From 960f49006dd308aea9d2c2478c7b44987825f54e Mon Sep 17 00:00:00 2001
From: urdapile <68215700+urdapile@users.noreply.github.com>
Date: Wed, 11 Dec 2024 19:04:26 -0300
Subject: [PATCH] Extracellular stimulation via .mod

Added the extracellular stimulation based on xtra.mod, useful for large networks. The xtra.mod should be added in some repository
---
 CHANGES.md                        |   2 +
 doc/source/user_documentation.rst |  32 +++++----
 netpyne/cell/compartCell.py       |  72 +++++++++++++------
 netpyne/network/stim.py           | 115 +++++++++++++++++++++++-------
 4 files changed, 159 insertions(+), 62 deletions(-)

diff --git a/CHANGES.md b/CHANGES.md
index f078f3dd9..85cc57570 100644
--- a/CHANGES.md
+++ b/CHANGES.md
@@ -1,3 +1,5 @@
+- Added extracellular stimulation with a supporting xtra.mod (which includes a global variable defining the temporal modulation and a pointer to link the extracellular mechanism in NEURON). Useful for large networks
+
 - Solved small bug when plotting colorbar in the raster plot colored by the LFP phase 
 
 - Solved conflict between diversity and segment coordinates (per population), used in LFP setups
diff --git a/doc/source/user_documentation.rst b/doc/source/user_documentation.rst
index 68c39ff78..47cbcfc97 100644
--- a/doc/source/user_documentation.rst
+++ b/doc/source/user_documentation.rst
@@ -835,13 +835,24 @@ The code below shows an example of how to create different types of stimulation
 
 		For ``'class': 'uniform'``, it should be specified ``referencePoint`` (optional - the point where the field is 0) and ``fieldDirection`` (the direction of the field as a list of two angles: the polar angle -between 0 and 180- and the azimuthal angle -between 0 and 360-).
 
-	* ``amp`` (optional): the amplitude of the external stimulation (mA for point source stimulation - V/m for uniform electrical field). If not specified, it is set to 0 (no stimulation).

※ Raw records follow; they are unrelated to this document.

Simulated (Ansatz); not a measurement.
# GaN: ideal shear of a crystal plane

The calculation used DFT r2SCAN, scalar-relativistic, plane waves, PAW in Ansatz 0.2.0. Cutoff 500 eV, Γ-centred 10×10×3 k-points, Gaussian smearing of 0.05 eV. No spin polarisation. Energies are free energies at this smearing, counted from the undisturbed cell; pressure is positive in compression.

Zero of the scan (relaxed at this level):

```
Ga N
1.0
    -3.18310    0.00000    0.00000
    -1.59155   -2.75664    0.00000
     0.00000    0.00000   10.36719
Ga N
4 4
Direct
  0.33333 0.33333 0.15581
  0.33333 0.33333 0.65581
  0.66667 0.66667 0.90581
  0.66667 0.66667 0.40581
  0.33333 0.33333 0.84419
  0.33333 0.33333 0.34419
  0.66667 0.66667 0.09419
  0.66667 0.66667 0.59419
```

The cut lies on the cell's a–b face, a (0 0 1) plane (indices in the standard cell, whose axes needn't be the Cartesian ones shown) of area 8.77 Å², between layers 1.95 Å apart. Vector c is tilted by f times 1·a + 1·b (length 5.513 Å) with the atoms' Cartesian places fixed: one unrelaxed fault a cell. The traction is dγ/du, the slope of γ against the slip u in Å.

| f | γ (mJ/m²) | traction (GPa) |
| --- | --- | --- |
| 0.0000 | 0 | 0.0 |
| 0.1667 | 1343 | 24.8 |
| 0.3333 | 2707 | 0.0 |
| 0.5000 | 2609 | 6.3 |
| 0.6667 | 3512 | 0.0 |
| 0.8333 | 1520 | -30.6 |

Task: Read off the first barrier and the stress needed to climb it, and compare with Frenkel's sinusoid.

+	* ``waveform``: a dictionary that specifies the temporal modulation. It is composed by:
 
-	* ``del`` (optional): starting time of the stimulation. If not specified, it is the simulation start time.
+		* ``type``: Temporal shape of the external stimulation. Available options: ``sinusoidal``, ``pulse``, ``external``. If not specified, the external stimulation is set to 0 (ground).
 
-	* ``dur`` (optional): duration (following starting time) of the stimulation. If not specified, it is the simulation end time.
+		* ``amp`` (optional): the amplitude of the external stimulation (mA for point source stimulation - V/m for uniform electrical field), valid for ``sinusoidal`` or ``pulse``. If not specified, it is set to 0 (no stimulation).
+
+		* ``del`` (optional): starting time of the stimulation, valid for ``sinusoidal`` or ``pulse``. If not specified, it is the simulation start time.
+
+		* ``dur`` (optional): duration (following starting time) of the stimulation, valid for ``sinusoidal`` or ``pulse``. If not specified, it is the simulation end time.
+
+		* ``freq`` (optional): frequency of the ``sinusoidal`` stimulation. If not specified, it is set to 0 (no stimulation).
+
+		* ``time`` (optional): when the stimulation is uploaded externally (``type``: ``external``), then this entry specifies either a pickle file with a list of times, or a numpy array with the same information. The (fixed) time interval between consecutive time points should be consistent to the integration timestep.
+
+		* ``signal`` (optional): when the stimulation is uploaded externally (``type``: ``external``), then this entry specifies either a pickle file with a list of values corresponding to the amplitudes (mA for point source stimulation - V/m for uniform electrical field) of the external signal, paired to the ``time`` list, or a numpy array with the same information.
+
+	* ``mod_based``: Boolean (default: False). It specifies if the simulation is based an external mod file (xtra.mod with a POINTER/RANGE called "ex" and a GLOBAL called "is"), following the guidelines in the NEURON forum. It is appropriate for large networks, althought is restricted to a single temporal modulation. With ``mod_based``: False, you can set superposition of many sources.
 
-	* ``waveform`` (optional): Temporal shape of the external stimulation. Available options: ``sinusoidal`` and ``pulse``. If not specified, the external stimulation is set to 0 (ground). If ``'waveform': 'sinusoidal'``, then the frequency should be specified via ``freq``. Otherwise it is set to 0 (no stimulation).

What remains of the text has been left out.